A price posture that compounds the refinery thesis

The reductions come from Dangote Petroleum Refinery and Petrochemicals, the 650,000 barrel-per-day complex in Lagos's Lekki Free Zone that is now the largest single-train refinery in the world. Anthony Chiejina, group chief branding and communications officer at Dangote Group, said in a statement that the price review aligns with the group's broader effort to improve supply efficiency, deepen domestic refining capacity and provide cost relief to consumers and businesses that rely on petroleum products for transportation, power generation and industrial activities.

The reduction also lands inside a broader pattern. Since commencing operations, the refinery has progressively expanded its share of the domestic market, displacing the majority of Nigeria's fuel imports on volume. Each successive price cut tightens the commercial argument against continued reliance on imported product and sharpens the political case for protecting the integrated downstream architecture Dangote has built around the refinery, the petrochemicals complex and the fertilizer plant on the same Lekki site.

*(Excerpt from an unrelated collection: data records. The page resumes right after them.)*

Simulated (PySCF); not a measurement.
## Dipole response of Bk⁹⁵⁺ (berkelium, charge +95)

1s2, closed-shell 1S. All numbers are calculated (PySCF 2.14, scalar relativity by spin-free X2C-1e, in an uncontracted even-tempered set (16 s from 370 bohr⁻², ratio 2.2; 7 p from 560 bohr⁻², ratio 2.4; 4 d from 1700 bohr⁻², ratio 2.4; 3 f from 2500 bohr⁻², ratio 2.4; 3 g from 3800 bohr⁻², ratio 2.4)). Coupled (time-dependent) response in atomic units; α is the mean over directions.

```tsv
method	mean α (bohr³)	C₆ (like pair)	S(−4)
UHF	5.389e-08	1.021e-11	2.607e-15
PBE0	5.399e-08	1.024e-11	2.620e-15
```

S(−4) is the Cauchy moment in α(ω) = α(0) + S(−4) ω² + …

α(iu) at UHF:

Global markets ease as the Hormuz risk fades

The cuts come against a backdrop of easing global crude prices. Brent has retreated in recent days as US and Iranian negotiators have intensified talks aimed at halting the regional conflict that drove crude through a multi-month spike earlier this year. Petrol that sold for about ₦870 per liter before the escalation now retails for ₦1,370 and above in major Nigerian cities, leaving headroom for further cuts as global product prices continue to drift down.

The refinery's growing role as the dominant supplier to Nigeria's downstream market means filling stations across the country are expected to adjust pump prices downward in the coming days. Petroleum retailers have indicated that the lag between an ex-depot reduction and a pump-level adjustment has shortened materially over the past six months as Dangote-supplied product has gained share.

The compounding refinery and IPO arc

The latest reduction lands at a particularly sensitive moment for the broader refinery thesis. The Nigerian Midstream and Downstream Petroleum Regulatory Authority argued in court on May 28 that Dangote petrol was too expensive and that fuel imports must continue. A second consecutive ex-depot cut in seven days is the cleanest possible commercial rebuttal to that argument and sits directly inside the June to July window for the planned refinery initial public offering, which is targeting a valuation of around $50 billion on the Nigerian Exchange.

The price posture is now functioning as a market signal in its own right. Investors evaluating the listing will read the recurring cadence of cuts as evidence that the refinery can defend domestic share while sustaining operating margins, even as global crude volatility continues.